Saturday, December 27, 2008

"Paradoxically (and inconsistent with expected value), ambiguity preceding a terrible outcome might be worse than the outcome itself"

From the Edge:


"BRIAN KNUTSON
Psychologist, Stanford University

WHEN WAITING IS THE HARDEST PART

How might the psychology of individuals matter in today's market?

Herbert Simon famously proposed that individuals suffer from "bounded" rationality— they can't attend to or remember everything all the time. Thus, far from optimizing, people muddle through decisions and "satisfice" instead. However, bounded rationality might only add noise, and needn't systematically bias people's risk preferences. On the other hand, recent theorists have argued that anticipatory emotional states (e.g., fear, excitement) can bias peoples' risk preferences(AS IS HAPPENING NOW ), and have begun to develop tools that allow them to test their claims.

For instance, neuroeconomists—including a motley crew of economists, psychologists, neuroscientists, and others—study how the brain makes decisions. Neuroimaging techniques have advanced over the past ten years such that they now allow scientists to track second-to-second changes in the activity of deep subcortical regions. This means we can examine activity in regions of the brain implicated in emotion not only after a decision has been made, but also during and even prior to the decision.

What have these fancy techniques revealed so far? First, the brain responds to uncertain future outcomes in a specific region (i.e., the anterior insula), and ambiguity (not knowing the probabilities of uncertain outcomes) provokes even greater activation in this same region. Further, insular activation precedes risk avoidance in investment tasks, and is even more pronounced before people "irrationally" avoid risks (i.e., or violate the choices of a risk-neutral, Bayesian-updating "rational" actor). Inflict enough ambiguity on enough people and you can immediately sense that they might lean towards risk aversion( IN THIS, I AGREE WITH JOHN TAYLOR. I'M JUST SAYING THAT THE MAIN AMBIGUITY ABOUT THE STRENGTH AND SCOPE OF THE GOVERNMENT GUARANTEES WERE TRIGGERED BY LEHMAN. THE RIPPLE EFFECT OF THE FEAR AND AVERSION TO RISK AND ACCOMPANYING FLIGHT TO SAFETY TOOK SOME TIME TO RIPPLE THROUGH TO OTHER PARTS OF THE ECONOMY AND MARKETS. ).

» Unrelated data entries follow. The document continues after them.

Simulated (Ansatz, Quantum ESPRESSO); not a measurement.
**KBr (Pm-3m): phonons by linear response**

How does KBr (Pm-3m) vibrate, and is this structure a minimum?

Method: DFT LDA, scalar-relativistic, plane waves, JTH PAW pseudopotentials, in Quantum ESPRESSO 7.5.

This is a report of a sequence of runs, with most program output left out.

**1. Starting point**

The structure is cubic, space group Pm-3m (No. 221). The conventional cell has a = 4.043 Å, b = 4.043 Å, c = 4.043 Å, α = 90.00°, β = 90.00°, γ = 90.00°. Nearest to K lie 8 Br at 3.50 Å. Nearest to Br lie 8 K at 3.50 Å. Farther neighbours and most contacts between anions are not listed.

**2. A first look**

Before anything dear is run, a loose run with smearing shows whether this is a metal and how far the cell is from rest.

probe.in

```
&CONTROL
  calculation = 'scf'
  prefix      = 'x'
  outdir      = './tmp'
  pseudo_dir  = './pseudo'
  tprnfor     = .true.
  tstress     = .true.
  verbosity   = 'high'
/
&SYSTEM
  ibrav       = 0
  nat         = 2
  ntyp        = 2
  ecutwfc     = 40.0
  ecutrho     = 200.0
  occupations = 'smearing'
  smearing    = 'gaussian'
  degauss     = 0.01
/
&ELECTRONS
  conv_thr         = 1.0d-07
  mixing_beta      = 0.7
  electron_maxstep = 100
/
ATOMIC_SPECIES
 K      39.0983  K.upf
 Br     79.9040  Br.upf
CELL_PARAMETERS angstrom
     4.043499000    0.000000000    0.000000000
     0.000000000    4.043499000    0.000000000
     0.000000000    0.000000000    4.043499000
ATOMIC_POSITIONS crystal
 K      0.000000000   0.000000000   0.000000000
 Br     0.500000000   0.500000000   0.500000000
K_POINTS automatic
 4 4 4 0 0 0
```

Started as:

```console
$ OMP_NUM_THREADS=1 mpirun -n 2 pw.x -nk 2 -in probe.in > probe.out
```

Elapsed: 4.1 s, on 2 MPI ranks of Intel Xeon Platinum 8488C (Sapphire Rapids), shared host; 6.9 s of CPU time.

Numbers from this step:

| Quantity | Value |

What are some implications of these findings for the current crisis? Presently, we need to put a price on ambiguous derivatives (a job for the economists). As long as the value of these contracts remains unresolved, this could generate ultra-uncertainty, which will promote fear, which will keep money in peoples' mattresses and out of the market( TRUE ). In the future, we should regulate (or incentivize)( I PREFER INCENTIVIZE AND SUPERVISE ) against contracts that resist pricing( ILLIQUIDITY ).

Paradoxically( AS I'VE SAID, PARADOX IS BASIC TO HUMAN EXISTENCE AND TO A HUMAN AGENCY EXPLANATION AND NARRATIVE THINKING ) (and inconsistent with expected value), ambiguity preceding a terrible outcome might be worse than the outcome itself( YES ). This could apply to derivatives or any dangerous scenario. Imagine teetering on the edge of a cliff in broad daylight. You look down to see a river running over rocks 100 meters below. Now imagine teetering on the edge of another cliff in the dead of the night. You peer down into a void. Which do you prefer?"

This is a terrific post. It explains exactly what has been going on since the Lehman Bankruptcy. Not understanding the consequences of inserting mass and systemic ambiguity into our economic system is the main cause of our crisis. We certainly had problems in our economy, but as Brad DeLong has shown, the amount of money these problems added up to do not warrant the virulence of the response. Only a Human Agancy Explanation, such as the one above, can do that.